5 weeks’ leave, 35‑hour weeks? What the NES review could mean for HR

From a push to increase minimum annual leave to calls for shorter standard hours and tighter rostering rules, unions are using the NES inquiry to re‑set the baseline for working time and flexibility

5 weeks’ leave, 35‑hour weeks? What the NES review could mean for HR

Australia’s National Employment Standards (NES) are undergoing their first dedicated review since they commenced 16 years ago, with various groups and individuals using the inquiry to push for substantial changes to working time, leave and redundancy settings.

The review has already been flagged to practitioners as one of the headline regulatory developments HR will need to track in 2026.

The public inquiry, underway today (1 May), is having the voices of unions, industry bodies, experts, legal practitioners and more to determine whether the NES are operating as intended and whether they remain adequate in light of contemporary work patterns, including unpaid overtime, seven‑day trading, complex shift systems and the growth of AI‑driven rostering.

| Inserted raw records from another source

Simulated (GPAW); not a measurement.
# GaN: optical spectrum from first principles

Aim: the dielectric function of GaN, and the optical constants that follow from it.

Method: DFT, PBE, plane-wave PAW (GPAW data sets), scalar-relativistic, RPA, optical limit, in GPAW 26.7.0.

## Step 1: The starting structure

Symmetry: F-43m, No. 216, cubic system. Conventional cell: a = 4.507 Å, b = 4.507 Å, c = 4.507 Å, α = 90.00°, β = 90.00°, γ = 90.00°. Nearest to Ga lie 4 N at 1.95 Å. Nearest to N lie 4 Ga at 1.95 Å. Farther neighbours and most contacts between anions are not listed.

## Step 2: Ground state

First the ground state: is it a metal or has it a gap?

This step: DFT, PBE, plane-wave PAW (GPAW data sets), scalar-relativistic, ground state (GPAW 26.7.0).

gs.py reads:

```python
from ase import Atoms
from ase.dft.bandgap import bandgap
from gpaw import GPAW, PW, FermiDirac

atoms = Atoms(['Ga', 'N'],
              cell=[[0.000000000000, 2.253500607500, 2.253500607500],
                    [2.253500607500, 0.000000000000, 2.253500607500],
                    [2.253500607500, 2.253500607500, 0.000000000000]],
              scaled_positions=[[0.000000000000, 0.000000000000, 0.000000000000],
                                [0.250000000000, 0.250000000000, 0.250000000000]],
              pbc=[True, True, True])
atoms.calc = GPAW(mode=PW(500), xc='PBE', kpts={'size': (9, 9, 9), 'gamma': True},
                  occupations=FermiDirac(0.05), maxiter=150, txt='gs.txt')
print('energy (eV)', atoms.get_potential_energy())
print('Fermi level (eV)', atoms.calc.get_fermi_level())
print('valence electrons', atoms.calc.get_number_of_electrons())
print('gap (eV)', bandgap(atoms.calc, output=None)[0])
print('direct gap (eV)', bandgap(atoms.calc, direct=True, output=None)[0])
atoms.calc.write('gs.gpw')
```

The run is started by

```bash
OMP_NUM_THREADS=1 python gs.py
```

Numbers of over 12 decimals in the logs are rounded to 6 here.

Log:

According to committee chair, Dr Carina Garland MP, said the hearing would grant the Committee an insight into the perspectives of various employee groups and advocates: "The Committee wants to find out how the National Employment Standards (NES) are operating on the ground every day for all kinds of Australian workers. In particular, it aims to understand whether the system is accessible, achieving its policy objectives, and keeping up with the realities of the evolving modern workplace 16 years after its introduction."

Speaking to HRD, she said the committee is using these hearings to assess whether the National Employment Standards (NES) remain “adequate” as the core framework for Australians’ workplace rights.

By “meeting employers and workers where they are at” and hearing directly about their experiences, the committee wants to understand how the NES operates in practice and whether it still functions as a “universal safety net” in a labour market that has changed substantially since its introduction in 2009.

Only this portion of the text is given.